One peculiarity of Victorian England is the rather very high number of illegitimate births and premarital conceptions relative to the periods before it. Illegitimate births and premarital conceptions reached their highest recorded level during Victorian times, as around 1650, less than 1% of all births were illegitimate and only 16% were premaritally conceived. In sharp contrast, in 1852, 6.8% of all births were illegitimate and over 40% were premaritally conceived. In certain areas in the United Kingdom, however, the percentages were even higher. In Eastern Scotland, over 60% of all births were premaritally conceived. Many rural areas in England also similar percentages.
Wrigley in his history on English populations has estimated through reconstitutions that for the period 1800-1837, about 37.6% of all 'first' births were premaritally conceived. He however points out that about a quarter of all 'first' births were illegitimate, implying the majority of first births occurred in a premarital context. I do not quite understand this, since only 6.8% of 'all' births were illegitimate, how can around 20-25% 'first' births be illegitimate?
Furthermore, in Michael Anderson's article on the social implications of demographic change for this period, he points out similarly to Wrigley that "an estimated 20 percent of first births were illegitimate and over half of all first births were probably conceived outside marriage".

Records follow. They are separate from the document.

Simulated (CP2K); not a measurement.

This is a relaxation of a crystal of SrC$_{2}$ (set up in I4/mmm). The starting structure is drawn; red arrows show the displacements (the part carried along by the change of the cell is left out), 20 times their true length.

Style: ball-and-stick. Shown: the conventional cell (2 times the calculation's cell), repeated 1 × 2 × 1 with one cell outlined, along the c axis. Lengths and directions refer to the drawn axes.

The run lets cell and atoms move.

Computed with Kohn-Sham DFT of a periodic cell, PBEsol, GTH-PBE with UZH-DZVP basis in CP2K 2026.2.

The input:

Is there any more detailed data available about this? We have much information about premaritally conceived 'first' births for the 1500s onwards but less so about 'first' births that were illegitimate. For example, is there any source which points out what percentage of such births were illegitimate in the 1850s or the 1830s and can present some statistical continuity or change? So far, we have only the '20 percent' figure available. It would be helpful for anything more detailed to be obtained on this matter.